I am trying to run SAS on a HPC with 48 cores but my code is only using about 5% of the available CPU's. I have set the CPUCOUNT to 48 in the config file so I'm not sure why it isn't working. Has anyone else run into this problem?

 

9 REPLIES 9
SASKiwi
PROC Star

What OS is running on your HPC and what SAS products? My understanding is you need to use HPC-enabled SAS products like Visual Analytics for single SAS jobs to fully utilise HPC.

barb3126
Calcite | Level 5

The OS is Linux and this is a super computer at my academic institution - unfortunately, they provide little to no support to SAS users. I am running a large simulation that is taking hours to run. I have implemented parallel processing but am not seeing any improvement in run time and CPU usage isn't going up. I am an experienced SAS programmer but haven't used parallel processing before. The code runs pretty quickly on my laptop when I run a small number of simulations but the same number of simulations is much slower on the HPC. I am wondering if I have not set the options up correctly or am missing something. Thanks for any help you can give! 

Reeza
Super User
Do you have a SAS server license or just a desktop? Did you also change the memory options to increase size?
SASKiwi
PROC Star

What SAS product are you using for the simulation? How are you doing your parallel processing? If you are using Base SAS then I guess you are using custom code for the parallel processing or are you using some other method?

 

Does your simulation use IO much? If so then that could be what is slowing you down.

barb3126
Calcite | Level 5

I am using Base SAS (server license) and have increased the CPUCOUNT to 48 and the MEMSIZE to 2147483648 in the config file. I am using the code below to simulate C levels (~7000) within B levels (~500) within A levels (~5000). I have been testing the code using 960 A levels and it is taking ~ 5 hrs to run. Our R version of the model runs in about 20 minutes for all 5000 A levels. We want to run the model in SAS so we can track each A-B-C combination through the system (i.e. run an agent-based model), which our R model doesn't do. We also want to compare the SAS and R results. 

 

I start by randomly generating the A levels. I then split this dataset into sub-datasets that will be used in each thread. I originally didn't do this but tried it because I was concerned that each thread opening the original dataset was slowing things down. I then use parallel processing to simulate the B levels and the C levels using data steps, which do quite a number of calculations. From the log, it appears that the threads are running sequentially instead of asynchronously. I have attached the performance metrics during the run.

 

%do i=1 %to &numthreads;

    %let begin=%eval((&i-1)*(&num_sim_thread) + 1);

    %let end=%eval(&begin + (&num_sim_thread) - 1);

    %if &end>&num_sim %then %let end=%eval(&num_sim);

      data risk.level_a_sim_t&i;

            set risk.level_a_sim (where=(&begin <= level_a_num <= &end));

      run;

%end;

 

%macro parallel(thr);

 

signon task&thr inheritlib=(risk);

%syslput _all_ /remote=task&thr;

rsubmit wait=no;

 

%put THREAD START TIME: %sysfunc(datetime(),datetime18.1);

%put _all_;

 

data step to simulate level b within each level a…

 

data step to simulate level c within each level b…

 

proc datasets to create index for level a, b and c…

 

data step to sample level c and calculate metrics…

 

data step to merge metrics back onto overall dataset and finish simulation…

 

%put THREAD END TIME: %sysfunc(datetime(),datetime18.1);

%put PROCESSING TIME:  %sysfunc(putn(%sysevalf(%sysfunc(TIME())-&datetime_start.),mmss.)) (mm:ss) ;

 

endrsubmit;

 

%mend parallel_processing;

 

%do i=1 %to &numthreads;

  %parallel(&i);

%end;

 

waitfor _ALL_ %do i=1 %to &numthreads; task&i %end; ;

 

%do i=1 %to &numthreads;

      signoff task&i;

%end;

 

 

ChrisNZ
Tourmaline | Level 20

A few notes:

- The network seems saturated. Are the disks local?
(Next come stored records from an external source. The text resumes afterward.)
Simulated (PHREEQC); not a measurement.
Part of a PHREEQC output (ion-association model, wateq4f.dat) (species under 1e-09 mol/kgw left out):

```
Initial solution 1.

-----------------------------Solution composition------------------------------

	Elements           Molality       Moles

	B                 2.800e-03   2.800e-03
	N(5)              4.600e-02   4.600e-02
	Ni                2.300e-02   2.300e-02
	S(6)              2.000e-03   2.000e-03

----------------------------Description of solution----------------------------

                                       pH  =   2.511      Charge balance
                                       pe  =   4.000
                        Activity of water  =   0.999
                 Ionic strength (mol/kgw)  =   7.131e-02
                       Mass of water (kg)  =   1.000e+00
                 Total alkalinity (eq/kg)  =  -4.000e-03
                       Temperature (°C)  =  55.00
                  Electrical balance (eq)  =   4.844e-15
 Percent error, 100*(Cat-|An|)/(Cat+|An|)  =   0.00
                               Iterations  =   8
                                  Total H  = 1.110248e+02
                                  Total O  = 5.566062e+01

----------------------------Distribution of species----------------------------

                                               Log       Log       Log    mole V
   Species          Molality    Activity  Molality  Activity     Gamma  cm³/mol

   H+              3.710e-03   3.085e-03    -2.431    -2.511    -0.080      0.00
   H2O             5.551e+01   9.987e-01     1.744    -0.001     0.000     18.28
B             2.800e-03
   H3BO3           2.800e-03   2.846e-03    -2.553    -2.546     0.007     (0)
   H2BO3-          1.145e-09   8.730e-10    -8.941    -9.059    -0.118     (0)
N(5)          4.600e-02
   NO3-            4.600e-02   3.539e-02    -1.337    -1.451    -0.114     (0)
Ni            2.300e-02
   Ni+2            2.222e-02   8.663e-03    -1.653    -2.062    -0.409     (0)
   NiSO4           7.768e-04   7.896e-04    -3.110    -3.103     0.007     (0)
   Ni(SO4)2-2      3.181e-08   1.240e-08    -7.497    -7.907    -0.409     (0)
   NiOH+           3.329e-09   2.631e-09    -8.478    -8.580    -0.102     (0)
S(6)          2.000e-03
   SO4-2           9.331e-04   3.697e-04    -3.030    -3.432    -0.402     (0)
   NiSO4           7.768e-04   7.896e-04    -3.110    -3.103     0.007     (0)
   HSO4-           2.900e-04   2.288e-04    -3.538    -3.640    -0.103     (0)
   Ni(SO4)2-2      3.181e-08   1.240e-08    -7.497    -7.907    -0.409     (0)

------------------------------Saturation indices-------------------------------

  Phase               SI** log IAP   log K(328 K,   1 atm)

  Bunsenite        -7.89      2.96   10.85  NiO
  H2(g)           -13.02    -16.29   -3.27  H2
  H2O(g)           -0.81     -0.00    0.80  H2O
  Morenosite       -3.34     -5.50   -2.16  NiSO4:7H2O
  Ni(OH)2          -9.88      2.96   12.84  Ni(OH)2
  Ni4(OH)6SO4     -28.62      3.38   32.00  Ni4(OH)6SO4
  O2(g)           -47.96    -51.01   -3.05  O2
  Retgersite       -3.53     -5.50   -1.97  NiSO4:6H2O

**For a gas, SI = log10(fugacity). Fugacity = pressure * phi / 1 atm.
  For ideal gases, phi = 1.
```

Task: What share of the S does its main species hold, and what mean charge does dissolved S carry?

- You access the same library with 48 processes. Unless the disks are really fast that is bound to cause contention.

- If the same table is accessed again and again for the different simulations and is the data set is small enough, you could try loading the table in memory with SASFILE after RSUBMIT. Maybe stagger the RSUBMITs a bit for this.

- What I would do: start with fewer processes. 2 then 4 , etc to see if there is a pattern. Hopefully 4 will be faster than 2 , but 12 might be the fastest, and beyond this you'll see that one resource is overloaded.

barb3126
Calcite | Level 5

This is a super computer and the server I am using has multiple nodes with 48 cores each. I'm fairly new to parallel processing and have read up quite a bit about it but am still struggling with how to code it right so I appreciate the help. So far, I have only been using one node and running 48 processes to take advantage of the 48 cores. I could request to use more nodes but am not sure how to call them from SAS. Any suggestions on how to do that? In the meantime, I will try scaling up as you suggest. Thanks!

SASKiwi
PROC Star

Your use of multiple SAS sessions for parallel processing is a good approach. I would focus on the steps in your simulation that are the slowest to understand where your bottlenecks are. 

ChrisNZ
Tourmaline | Level 20

As @SASKiwi said, the structure of your program is fine. 

 

You have to look at how it runs, and find the bottlenecks (SAS steps to be optimised and/or hardware contentions).